Split Testing: Interpreting An Example
Case Studies - Justin Premick - November 8th, 2006 - PermalinkI brought up the topic of split testing a while back. However, I didn’t have a sample split test to refer you to at the time.
So, I went back and found an example. Let’s take a look at a split test, what was varied, and what we might infer from our results.
The following stats are from a message that we sent out to our AWeber Test Drive subscribers to inform them about a new article on our website. Open percentages for each appear in the right-hand column.

The complete subjects were:
Learn How to Get More Customers from Free Downloads
{!firstname_fix} Learns How to Convert Free Downloads to Customers
Converting More Free Downloads to Paid Customers
Conversion Secrets for Free Downloads to Paid Customers
By looking at the open rate statistics, we see that the message with subject Conversion Secrets for Free Downloads to Paid Customers garnered the best open rate at 20.6%.
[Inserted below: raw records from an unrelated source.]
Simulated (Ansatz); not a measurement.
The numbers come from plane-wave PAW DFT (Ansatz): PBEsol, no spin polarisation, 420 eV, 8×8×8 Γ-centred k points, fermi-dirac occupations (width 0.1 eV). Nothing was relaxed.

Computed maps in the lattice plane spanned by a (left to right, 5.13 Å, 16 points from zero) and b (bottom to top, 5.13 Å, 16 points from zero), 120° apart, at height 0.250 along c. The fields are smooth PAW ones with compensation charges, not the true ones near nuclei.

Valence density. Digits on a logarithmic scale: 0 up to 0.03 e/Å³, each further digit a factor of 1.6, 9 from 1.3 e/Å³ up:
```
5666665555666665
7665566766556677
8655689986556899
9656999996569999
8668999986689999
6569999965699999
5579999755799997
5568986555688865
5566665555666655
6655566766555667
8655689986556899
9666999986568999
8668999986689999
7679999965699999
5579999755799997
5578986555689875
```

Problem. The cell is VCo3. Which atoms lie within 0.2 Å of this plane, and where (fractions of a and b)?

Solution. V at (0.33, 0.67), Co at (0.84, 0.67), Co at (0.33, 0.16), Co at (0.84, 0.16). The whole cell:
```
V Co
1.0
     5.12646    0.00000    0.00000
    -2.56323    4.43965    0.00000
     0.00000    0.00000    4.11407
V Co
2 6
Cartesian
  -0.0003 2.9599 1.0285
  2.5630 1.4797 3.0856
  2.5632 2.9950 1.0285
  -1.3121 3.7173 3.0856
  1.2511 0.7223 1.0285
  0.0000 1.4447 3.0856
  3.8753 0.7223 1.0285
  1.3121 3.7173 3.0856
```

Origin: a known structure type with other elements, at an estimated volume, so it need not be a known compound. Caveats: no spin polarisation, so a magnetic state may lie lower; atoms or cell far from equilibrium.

So what do we learn from this?
First of all, all four messages were sent at the same time, so differences in send date and time did not contribute to the difference in open rates. Also, the content of the messages is identical, so any effects due to content filtering would be based on the subject only, which is what we’re testing.
The use of the word “Secrets” contributed to a greater open rate. It implies that the information in the message is not widely known, and is valuable due to that scarcity.
I attribute the success of the next-best subject to personalization.
Including the recipient’s first name didn’t get us as high an open rate as using the word “Secrets,” but it did get a better open rate than not using “Secrets” nor personalization.
A future message might use a subject that included personalization and a psychological trigger such as the word “Secrets” to maximize open rates.
This entry was posted on Wednesday, November 8th, 2006 at 2:00 pm and is filed under Case Studies. You can follow any responses to this entry through the RSS 2.0 feed. You can leave a comment response, trackback from your own site, or permalink.

November 8th, 2006 at 2:53 pm
Be careful when split testing that your sample size is valid.
As a real eye-opener, try split testing identical pages. The results will NOT be evenly distributed.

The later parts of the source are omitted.